Hesham Shamaly's 22-year-old cousin, Salem, was also executed by the Israeli soldiers who had taken up positions in the neighborhood. When Salem Shamaly returned to his neighborhood during the temporary ceasefire at 3:30pm on July 20 to search for missing family members alongside members of the International Solidarity Movement (ISM), he apparently crossed the imaginary red line drawn by the soldiers. When he waded into a pile of rubble, a single shot rang out from a nearby sniper, sending his body crumpling to the ground. As he attempted to get up, another shot struck him in the chest. A third shot left his body limp.
The incident was captured on camera by a local activist named Muhammad Abedullah, then disseminated across the world by the ISM. Israeli military spokespeople were strangely silent. Back in Gaza City, where survivors of the Shamaly family had taken shelter in a relative's apartment, Salem Shamaly's sister and cousin received an emailed link to the video.
Over the next three minutes, they watched Salem die. They knew it was him because they recognized the sound of his voice as he cried out for help.
Despair and Resistance
In an apartment on Remad Street in Gaza City, I met the parents, siblings and cousins of Salem Shamaly. They had been forced to relocate here after their home was completely obliterated by Israeli tank shells and drone strikes in Shujaiya. The apartment was crowded but impeccably clean. It was a more desirable arrangement than one of the UN schools where most of their neighbors lodged in squalid conditions with little to no privacy, though no less an indignity.
Salem Shamaly's father, 62-year-old Khalil, said the family evacuated Shujaiya at 8am. As soon as they reached safety, they realized Salem was missing. "It's impossible to put into words how difficult it was," Khalil Shamaly said. "We waited for two or three days not knowing and when we found out, it was too difficult to handle. I have had to call on God and he helped me."

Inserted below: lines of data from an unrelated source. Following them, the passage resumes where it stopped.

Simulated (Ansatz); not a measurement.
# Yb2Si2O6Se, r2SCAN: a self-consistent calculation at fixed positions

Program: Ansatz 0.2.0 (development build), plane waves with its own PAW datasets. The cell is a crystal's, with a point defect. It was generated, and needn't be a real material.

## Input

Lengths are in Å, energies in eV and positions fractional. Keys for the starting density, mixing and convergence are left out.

The attacks on Shujaiya continued for days, making it impossible for the Shamaly family to retrieve Salem's body. They beseeched the ICRC for help but after so many attacks on their vehicles from the Israeli army, which had declared all of Shujaiya a "closed military zone," they were unwilling to approach the area. Salem's father, Khalil, still believes his son might have been saved if he was evacuated right away.